Does $ x^p+y^p=kz^p$ have any solutions when $x,y,z,k,p>2, gdc(x,y,z)=1$?

Question

Does the Diophantine equation

$$\displaystyle x^p+y^p=k(z^p)$$

have any solutions when $x,y,z,k,p>2, $ and $ x,y,z$ are co-primes?

Answer 1

Let $a,b$ be two positive integers, and $p$ odd prime.

Then $$(a^{p}-b)^{p}+(a^{p}+b)^{p} \equiv 0 \pmod{a^{p}}$$ Thus $k=\frac{(a^{p}-b)^{p}+(a^{p}+b)^{p}}{a^{p}}$ is integer and

$x=(a^{p}-b)^{p}, y=(a^{p}+b)^{p}, z=a, k, p$ is a solution.

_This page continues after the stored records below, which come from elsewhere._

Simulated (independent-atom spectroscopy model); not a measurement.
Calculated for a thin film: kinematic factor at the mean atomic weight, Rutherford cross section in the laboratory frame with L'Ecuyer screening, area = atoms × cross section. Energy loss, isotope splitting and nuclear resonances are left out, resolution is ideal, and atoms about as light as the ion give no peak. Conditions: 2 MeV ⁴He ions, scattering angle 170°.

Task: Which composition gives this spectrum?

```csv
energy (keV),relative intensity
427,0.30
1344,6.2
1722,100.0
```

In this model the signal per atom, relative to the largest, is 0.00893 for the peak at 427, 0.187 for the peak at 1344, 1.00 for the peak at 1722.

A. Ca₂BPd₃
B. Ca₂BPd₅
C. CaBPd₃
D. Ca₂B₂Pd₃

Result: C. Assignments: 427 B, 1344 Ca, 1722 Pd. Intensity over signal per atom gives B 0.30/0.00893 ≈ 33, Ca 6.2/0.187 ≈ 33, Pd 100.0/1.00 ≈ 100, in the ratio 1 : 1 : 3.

And it is easy to generate relatively prime solutions( for example $a$ is odd prime, $b=2$).

In the case $p=3, a=3, b=2$ for example we get

$$25^3+29^3 =1482 \cdot 3^3$$

Answer 2

Like

$$3^3+5^3=19\cdot 2^3\ldots?$$

Oops! $\;2\rlap{\,\,/}>2\;$...or only $\;p>2\;$ ?